Downloading a file from the grid

Learning Objectives

  • Obtain a DST file from the grid

In the previous section, we obtained a file called:

MC_2016_27163002_Beam6500GeV2016MagDownNu1.625nsPythia8_Sim09c_Trig0x6138160F_Reco16_Turbo03_Stripping28r1NoPrescalingFlagged_ALLSTREAMS.DST.py

which contains the following section:

IOHelper('ROOT').inputFiles(['LFN:/lhcb/MC/2016/ALLSTREAMS.DST/00070793/0000/00070793_00000001_7.AllStreams.dst',
'LFN:/lhcb/MC/2016/ALLSTREAMS.DST/00070793/0000/00070793_00000002_7.AllStreams.dst',
'LFN:/lhcb/MC/2016/ALLSTREAMS.DST/00070793/0000/00070793_00000003_7.AllStreams.dst',
'LFN:/lhcb/MC/2016/ALLSTREAMS.DST/00070793/0000/00070793_00000004_7.AllStreams.dst',
...
], clear=True)

which is just a collection of Logical File Names on the grid.

This is a list of files that make up the dataset we are interested in. Each of the files contains a number of individual events, so if we just want to take a quick look at the dataset, it is sufficient to just obtain one of those files.

Before we can download the file, we need to set up our connection with the grid and load the Dirac software:

lhcb-proxy-init

Initialisation of the proxy might take a while and should ask you for your certificate password.

Once we have a working Dirac installation, getting the file is as easy as

lb-dirac dirac-dms-get-file LFN:/lhcb/MC/2016/ALLSTREAMS.DST/00070793/0000/00070793_00000001_7.AllStreams.dst

Again this will take a while but afterwards you should have a file called 00070793_00000001_7.AllStreams.dst in the directory where you called the command.

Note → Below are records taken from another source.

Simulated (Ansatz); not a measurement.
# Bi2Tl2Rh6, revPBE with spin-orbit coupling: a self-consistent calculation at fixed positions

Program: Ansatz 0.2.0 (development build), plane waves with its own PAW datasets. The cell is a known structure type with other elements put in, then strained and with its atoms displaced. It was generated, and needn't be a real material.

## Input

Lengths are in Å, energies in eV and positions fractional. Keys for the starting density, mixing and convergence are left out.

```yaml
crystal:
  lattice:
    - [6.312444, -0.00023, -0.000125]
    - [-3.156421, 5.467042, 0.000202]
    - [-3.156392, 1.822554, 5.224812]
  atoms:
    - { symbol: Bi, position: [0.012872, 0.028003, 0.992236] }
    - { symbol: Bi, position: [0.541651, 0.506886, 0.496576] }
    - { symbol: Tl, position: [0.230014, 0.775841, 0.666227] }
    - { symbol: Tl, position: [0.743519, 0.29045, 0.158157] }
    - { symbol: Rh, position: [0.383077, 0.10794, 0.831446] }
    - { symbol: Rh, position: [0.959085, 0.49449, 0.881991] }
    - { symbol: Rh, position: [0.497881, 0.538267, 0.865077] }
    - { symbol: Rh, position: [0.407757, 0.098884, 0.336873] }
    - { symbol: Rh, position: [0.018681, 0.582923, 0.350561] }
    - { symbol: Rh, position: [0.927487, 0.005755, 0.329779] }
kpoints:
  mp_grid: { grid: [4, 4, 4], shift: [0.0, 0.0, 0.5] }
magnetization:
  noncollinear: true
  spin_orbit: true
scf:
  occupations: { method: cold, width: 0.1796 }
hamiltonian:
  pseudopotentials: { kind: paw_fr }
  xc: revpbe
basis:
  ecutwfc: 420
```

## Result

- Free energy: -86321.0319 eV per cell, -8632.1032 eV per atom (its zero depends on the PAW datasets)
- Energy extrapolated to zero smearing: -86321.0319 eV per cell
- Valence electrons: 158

Downloading the file during a Starterkit lesson

Lots of people downloading the same file at the same time can be very slow. As a workaround, the file is also available on EOS, and can be downloaded to your current directory with the following command:

$ xrdcp root://eosuser.cern.ch//eos/user/l/lhcbsk/data-sets/00070793_00000001_7.AllStreams.dst .

Since these files tend to be quite large, you might want to use your AFS work directory instead of your AFS user directory to store files (if you want to increase your AFS user and work spaces quota, you can follow the instructions on CERN Resources Portal - you can get up to 10GB of space for your AFS user directory and up to 100GB for your workspace).

Alternative: read files remotely instead of downloading them

To avoid filling up your AFS quota with DST files, you can also pass Gaudi an XML catalog such that it can access them remotely.

First generate the XML catalog with

lb-dirac dirac-bookkeeping-genXMLCatalog --Options=MC_2016_27163002_Beam6500GeV2016MagDownNu1.625nsPythia8_Sim09c_Trig0x6138160F_Reco16_Turbo03_Stripping28r1NoPrescalingFlagged_ALLSTREAMS.DST.py --Catalog=myCatalog.xml

and add

from Gaudi.Configuration import FileCatalog
FileCatalog().Catalogs = [ "xmlcatalog_file:/path/to/myCatalog.xml" ]

to your options file. See the bookkeeping twiki.

Warning: the replicas of an LFN may change, so first try to regenerate the XML catalog in case you cannot access a file using this recipe.

If you want to obtain all the files, you can copy and paste the list of file names from the file you got from the bookkeeping and paste them into the following python script for convenience.

# Your list of file names here
FILES = []

if __name__ == '__main__':
    from subprocess import call
    from sys import argv

    n_files = len(FILES)
    if len(argv) > 1:
        n_files = int(argv[1])

    files = FILES[:n_files]
    for f in files:
        print('Getting file {0}.'.format(f))
        call('dirac-dms-get-file {0}'.format(f), shell=True)
    print('Done getting {0} files.'.format(n_files))

Save it as getEvents.py and use it via lb-dirac python getEvents.py [n]. If you specify n, the script will only get the first n files from the grid.

Such a clever script!

dirac-dms-get-file (and the other dirac-dms-* scripts) is actually able to extract the LFNs from any file and download them for you. So a simple

 lb-dirac dirac-dms-get-file --File=MC_2016_27163002_Beam6500GeV2016MagDownNu1.625nsPythia8_Sim09c_Trig0x6138160F_Reco16_Turbo03_Stripping28r1NoPrescalingFlagged_ALLSTREAMS.DST.py

would do to download them all!